Israel, U.S. offer polite reassurances Clinton, Netanyahu reaffirm intentions on peace, national ties

July 10, 1996|By Carl M. Cannon | Carl M. Cannon,SUN NATIONAL STAFF

WASHINGTON -- Israeli Prime Minister Benjamin Netanyahu assured President Clinton yesterday that he would strive to keep the Middle East peace process alive. But the Israeli leader made clear that his first priority was protecting Israel from terrorist attacks.

"We have a determination to work with those Arab leaders who are interested in seeking peace," Netanyahu said in his first visit to the United States as Israel's head of government.

He added that it would be a "bad mistake" to turn away from the peace negotiations.

"I believe that the tide of history cannot be turned back," he said.

Netanyahu made those observations while standing beside Clinton at a joint White House news conference.

It was one of the few times in his presidency when Clinton seemed content to take a back seat to a foreign leader in his company. While his Israeli counterpart spoke, Clinton listened intently, hands folded in front of him, his eyes on Netanyahu's face.

One White House foreign policy official characterized the meeting between the two as "serious," and said: "It was a beginning."

"We didn't modify our position, and he certainly didn't modify his," the official said. "He tried to signal to us that he is interested in peace -- and I'm sure he is. But with him, security always comes first. He's just not going to take the chances for peace that [former Prime Minister Shimon] Peres would have."

In his remarks, Clinton reaffirmed the bonds between Israel and the United States.

"Israel has changed governments but, as I told the prime minister, the historic relationship between the United States and Israel has not and will not change," he said.

Netanyahu sounded the same theme, saying that the relationship between the two nations "transcends personalities and politics and parties."

This was a delicate reference to the open support by the Clinton administration for Peres, Netanyahu's opponent in the May 29 Israeli election.
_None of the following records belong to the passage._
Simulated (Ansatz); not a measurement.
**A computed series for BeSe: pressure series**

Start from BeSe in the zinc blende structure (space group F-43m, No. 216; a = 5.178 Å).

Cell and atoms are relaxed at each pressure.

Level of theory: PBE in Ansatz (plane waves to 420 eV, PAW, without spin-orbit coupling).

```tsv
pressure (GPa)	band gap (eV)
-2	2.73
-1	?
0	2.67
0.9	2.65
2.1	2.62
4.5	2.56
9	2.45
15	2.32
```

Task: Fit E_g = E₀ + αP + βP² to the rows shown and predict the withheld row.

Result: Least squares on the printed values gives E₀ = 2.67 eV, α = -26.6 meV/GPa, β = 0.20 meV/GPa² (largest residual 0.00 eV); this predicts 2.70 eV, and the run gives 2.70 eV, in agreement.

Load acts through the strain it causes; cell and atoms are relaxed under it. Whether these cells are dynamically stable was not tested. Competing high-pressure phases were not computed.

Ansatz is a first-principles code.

This week's visit is envisioned by both governments as an opportunity to build the foundation for a future personal relationship.

"This is a region of the world and a subject where personal relationships count to an extraordinary degree," said White House press secretary Mike McCurry. "This was never going to be a meeting that produced a major breakthrough in the peace process. They were both trying to develop a personal rapport that will be very, very key as the process moves forward."

When they appeared in public, the chemistry between the two men was hard to read.

In their private meeting, Netanyahu laid out his position for the president in a deliberate and precise manner, one White House official said. Netanyahu's presentation did not differ substantively from what he said in his campaign or his remarks at the news conference, when he said that the peace process cannot co-exist with terrorist attacks on Israel's citizens -- and that everything else would take a back seat.

For his part, White House officials said, Clinton expressed the U.S. view that additional Israeli settlements in the occupied Arab territories would be unwise, that pulling Israeli troops out of the West Bank city of Hebron would be a positive gesture and that meeting face to face with Arafat might get the peace process moving again.

Asked by reporters if Netanyahu should meet with Arafat, Clinton offered only a gentle nudge, saying: "The more contact the better."

Netanyahu also was polite, but made it plain that he would not be rushed.

"I said that if I deem it necessary for peace or for the interest of Israel to meet Arafat, I wouldn't rule it out," he said.

In Jerusalem, Palestinian leaders called on Clinton to pressure Netanyahu to reopen the Gaza Strip, which the Israeli army sealed after last winter's suicide bombings in Israel.

"The peace process is slipping out of our hands like sand," said Saeb Erekat, a Palestinian Cabinet minister. "There seems to be no indication the Americans will put pressure on Netanyahu to continue the peace process."

Netanyahu's response came in Washington, where he repeated his demand that Palestinian leaders put a stop to terrorist attacks on Israel. He suggested that if this were done, he would meet with Arafat and reopen Gaza.

Netanyahu acknowledged that the ban causes economic hardship for the Arabs who live there and said: "As soon as I deem the security conditions will allow it, I will ease the closure."